2.1. Employment History Files
2.1.1. Overview
The Employment History Files are a set of job-level tables in the LEHD data. The source of the jobs data is earnings records collected by state unemployment insurance programs, called UI wage record data. These consist of quarterly reports of earnings for all UI-covered employees, provided by employers to states and shared with Census via a cooperative partnership. More information on UI-covered employment and wages is available in previous sections of this document.
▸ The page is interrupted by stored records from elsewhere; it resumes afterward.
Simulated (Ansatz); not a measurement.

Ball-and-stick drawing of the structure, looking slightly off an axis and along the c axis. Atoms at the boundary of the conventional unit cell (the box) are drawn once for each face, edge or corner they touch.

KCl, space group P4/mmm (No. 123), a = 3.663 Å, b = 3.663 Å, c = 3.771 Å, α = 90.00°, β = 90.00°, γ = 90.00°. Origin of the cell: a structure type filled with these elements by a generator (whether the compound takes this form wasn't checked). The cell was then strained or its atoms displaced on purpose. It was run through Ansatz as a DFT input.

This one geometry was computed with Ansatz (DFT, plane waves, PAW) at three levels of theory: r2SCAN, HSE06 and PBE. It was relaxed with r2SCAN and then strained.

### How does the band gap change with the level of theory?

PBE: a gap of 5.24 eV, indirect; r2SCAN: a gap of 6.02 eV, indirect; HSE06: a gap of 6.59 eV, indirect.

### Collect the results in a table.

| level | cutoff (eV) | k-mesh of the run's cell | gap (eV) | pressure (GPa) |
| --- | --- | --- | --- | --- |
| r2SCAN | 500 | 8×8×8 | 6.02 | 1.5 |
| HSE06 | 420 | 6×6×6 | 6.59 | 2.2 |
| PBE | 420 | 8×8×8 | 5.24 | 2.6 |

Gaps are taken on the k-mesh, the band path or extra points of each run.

The EHF file family consists of four tables:
Employment History File (EHF_ZZ)
This table contains annual records with quarterly earnings for each covered job in a state. This is a simple file that is relatively easy to use for research analysis.
Scope: State
Key: PIK SEIN SEINUNIT YEAR
Job History File (JHF_ZZ)
This is a wide file containing the earnings arrayed in quarterly variables for each job. In addition to the earnings available in the EHF, the JHF contains imputed establishments for multi-unit employers and successor-predecessor information. The earnings arrays in the JHF are also useful for calculating worker flows. Job spells may be recorded on multiple records in this table as a result of identifier changes or imputation.
Scope: State
Key: PIK SEIN SPELL_U2W
Earnings Indicators (EHF_US_INDICATORS)
This file contains flags indicating whether or not a PIK had earnings reported in any state in the LEHD system. This is useful for identifying bias in research samples using a subset of state UI data.
Scope: National
Key: PIK YEAR
Earnings Availability (EHF_US_AVAILABILITY)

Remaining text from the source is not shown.